President's favorite book is Self reliance. Couple of years ago, I forwarded this essay to people I know and the responses were like its incongruous, quixotic et al. The truth is its hard to read since its full of abstractions incomprehensible by the sound byte driven and spoon fed culture. All those memories came back when I read a column bashing Ralph Waldo Emerson.
I wasn't born in this country and Emerson wasn't part of my curriculum in India but yet I can draw analogies to these bashing from the bashings Gandhi receives in India. These great men are like a thorn to us since their life and words are a perceptual remainder of our lack of or ever oscillating conscientious nature. These men are our worst nightmare and we feel immense satisfaction by avoiding their words but yet consoling ourselves by putting them on a demi-god pedestal (calling them "prefect") unattainable by humans (like they were some "different" evolutionary miracle).
My favorite line from Self reliance:
"In every work of genius we recognize our own rejected thoughts: they come back to us with a certain alienated majesty."
Those are some beautiful words helping to light up an intellectual spark in youngsters (but age hardly matters here), giving hope to pursue their ideas (not to be confused with dreams) without the fear of rejection and ridiculed.

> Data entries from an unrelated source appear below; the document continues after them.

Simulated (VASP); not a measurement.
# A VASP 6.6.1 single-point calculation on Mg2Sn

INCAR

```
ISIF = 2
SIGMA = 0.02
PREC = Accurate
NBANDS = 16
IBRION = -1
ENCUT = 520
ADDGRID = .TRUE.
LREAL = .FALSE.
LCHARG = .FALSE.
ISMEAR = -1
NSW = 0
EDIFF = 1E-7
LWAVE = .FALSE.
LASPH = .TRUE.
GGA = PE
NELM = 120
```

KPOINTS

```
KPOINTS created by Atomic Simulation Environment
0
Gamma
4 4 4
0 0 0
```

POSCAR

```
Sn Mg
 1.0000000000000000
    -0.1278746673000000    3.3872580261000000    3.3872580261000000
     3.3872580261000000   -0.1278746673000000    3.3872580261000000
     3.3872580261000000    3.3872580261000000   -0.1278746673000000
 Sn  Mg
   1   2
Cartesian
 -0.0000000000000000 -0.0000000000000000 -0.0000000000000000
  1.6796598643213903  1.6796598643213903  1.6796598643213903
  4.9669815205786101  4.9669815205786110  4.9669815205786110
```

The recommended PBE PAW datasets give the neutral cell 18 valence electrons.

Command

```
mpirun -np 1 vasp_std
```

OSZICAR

Lets not talk about those who get the wrong message, hitch-hike on ideas of others and derive immense pleasure by calling it their own, living and dying in that fallacy.
The nature of ideas or visions has always been a cumulative effect passed down from generations, like a relay race, each generation carrying necessary spark to keep the fire lit. The truth in self reliance is courage with humility and it was never about inflated self-esteem.
It's no accident that self reliance depends on the most beautiful words in English language - "I don't know".